By Stacey Richter
SEVERED LIMBS, EXPLODING heads, blood-splattered walls--they're not for everyone. If you happen to have a low tolerance for gore, I suggest you avoid From Dusk Till Dawn, a vampire/gangster/nudie hybrid from director Robert Rodriguez (who made El Mariachi and Desperado) and writer Quentin Tarantino. But if your aesthetic sensibility is a little more aggressive, or if you've been toughened by regular exposure to chainsaw flicks and Roadrunner and Coyote cartoons, you'll probably find much of the carnage in From Dusk Till Dawn is a playful, slightly off-kilter parody of film violence. This is goofy, fun entertainment, at least as long as it doesn't make you sick.
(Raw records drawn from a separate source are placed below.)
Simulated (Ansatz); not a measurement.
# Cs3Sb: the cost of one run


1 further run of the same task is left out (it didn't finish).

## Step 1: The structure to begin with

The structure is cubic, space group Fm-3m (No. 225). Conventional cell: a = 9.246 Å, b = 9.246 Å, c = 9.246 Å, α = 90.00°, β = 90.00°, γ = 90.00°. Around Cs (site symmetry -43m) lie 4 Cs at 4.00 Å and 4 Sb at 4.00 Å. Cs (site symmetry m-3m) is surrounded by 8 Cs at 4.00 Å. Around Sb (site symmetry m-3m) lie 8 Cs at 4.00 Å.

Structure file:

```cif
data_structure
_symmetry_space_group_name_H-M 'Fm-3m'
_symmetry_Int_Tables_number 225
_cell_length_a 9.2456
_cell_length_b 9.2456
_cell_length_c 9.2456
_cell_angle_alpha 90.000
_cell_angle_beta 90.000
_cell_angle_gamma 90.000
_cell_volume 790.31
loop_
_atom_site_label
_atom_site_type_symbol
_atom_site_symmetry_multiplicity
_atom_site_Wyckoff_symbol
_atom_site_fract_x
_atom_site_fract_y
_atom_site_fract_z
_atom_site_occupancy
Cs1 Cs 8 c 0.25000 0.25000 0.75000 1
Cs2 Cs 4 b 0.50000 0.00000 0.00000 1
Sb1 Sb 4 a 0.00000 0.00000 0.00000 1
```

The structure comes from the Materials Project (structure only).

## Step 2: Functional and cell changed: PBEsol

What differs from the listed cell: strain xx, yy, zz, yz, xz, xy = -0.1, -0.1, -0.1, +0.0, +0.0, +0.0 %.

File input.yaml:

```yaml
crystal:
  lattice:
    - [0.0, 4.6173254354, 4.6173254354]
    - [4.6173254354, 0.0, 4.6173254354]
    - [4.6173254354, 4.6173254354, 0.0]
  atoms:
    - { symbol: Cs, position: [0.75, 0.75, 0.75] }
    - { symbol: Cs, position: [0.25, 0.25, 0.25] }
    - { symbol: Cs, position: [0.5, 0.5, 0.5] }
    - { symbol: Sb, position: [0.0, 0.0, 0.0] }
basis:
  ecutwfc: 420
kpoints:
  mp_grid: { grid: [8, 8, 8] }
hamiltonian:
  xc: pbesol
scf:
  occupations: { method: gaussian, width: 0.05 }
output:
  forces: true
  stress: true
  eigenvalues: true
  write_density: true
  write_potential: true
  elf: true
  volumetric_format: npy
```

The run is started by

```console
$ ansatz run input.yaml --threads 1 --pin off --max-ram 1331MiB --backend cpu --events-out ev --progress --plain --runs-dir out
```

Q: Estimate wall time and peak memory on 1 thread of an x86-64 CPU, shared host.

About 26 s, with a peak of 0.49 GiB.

Quentin Tarantino and George Clooney (of ER fame) play bad-guy brothers on the run from the Law. One brother has busted the other out of jail and they're the target of an intensive manhunt. Tarantino isn't much of an actor--his voice is untrained and you can see him leaving the moment to plan ahead--but, mercifully, his role is small and he plays a psychotic, so it's easy to hate him. George Clooney is better, but he still gives off the groomed, controlled air of a Hollywood actor going through his paces. (For contrast, you can watch Sean Penn totally embody a criminal in Dead Man Walking.) The strange thing is, this level of artificiality actually works for the movie. The plot is so over-the-top, so blatantly made-up, that the medium acting, so-so special effects and fake-looking set-design all converge to make a film that borders, but never wholly veers, into camp.
What happens is this: The two brothers hijack a minister (Harvey Keitel) and his family (including his budding daughter, played by Juliette Lewis) and force them on a detour to Mexico. There, the criminals are supposed to meet up with their protectors at a remote bar called the Tittie Twister. So far, the movie is the regular tough-guy gangster type, but at the bar, all the patrons abruptly turn into vampires. This is just so ridiculous it's thrilling. Movies almost always pick a genre and stick to it; the fact that one dares to hop around between types is freeing, in a silly, playful way. When the vampires emerge and start sucking, the fakeness of the movies is suddenly exposed. Let's face it, in real life there really is crime, but only in movies can we find the undead.
Once From Dusk Till Dawn starts in with the vampires, it begins to flirt heavily with satire and camp. At times, like when Fred Williamson gives a stirring speech about the horrors of 'Nam, it veers all the way into parody. (It's a little like stuffing bits of Dracula: Dead And Loving It into a "serious" thriller, like Natural Born Killers.) For his screenplay, Tarantino borrows an irreverent array of standard plot and character devices from seventies' horror and action flicks--especially the kind of dialogue that aims to give a flimsy moral covering to violent action. While fighting vampires, one brother asks the minister, "What do you want to be: a faithless preacher, or a mean motherfuckin' servant for God?" The minister, who's been doubting his faith, chooses to be a mean motherfucker for God, and the killing begins.
At its best, From Dusk Till Dawn has the feel of a show being put on by a gang of smart, mischievous kids. The most enjoyable moments come when the 10-year-old-kid, free-form theory of storytelling kicks into action: and then, they get in a fight...and then, everyone turns into vampires! At other times though, From Dusk Till Dawn slips un-selfconsciously back into the unsatisfying conventions of bloody movies. Though Tarantino is known for writing unexpected dialogue, there's no surplus of witty banter to keep things moving here. From Dusk Till Dawn is exhilarating at the moments it crosses the boundary from one genre to another, but once entrenched in the gangster or vampire conventions, it tends to fall flat.
This movie really isn't for everyone. Probably the more TV you've soaked up in your lifetime, the more likely it is you'll enjoy the barrage of blood and media references. When you get right down to it, this movie isn't really about gangsters and vampires at all--it's about other movies.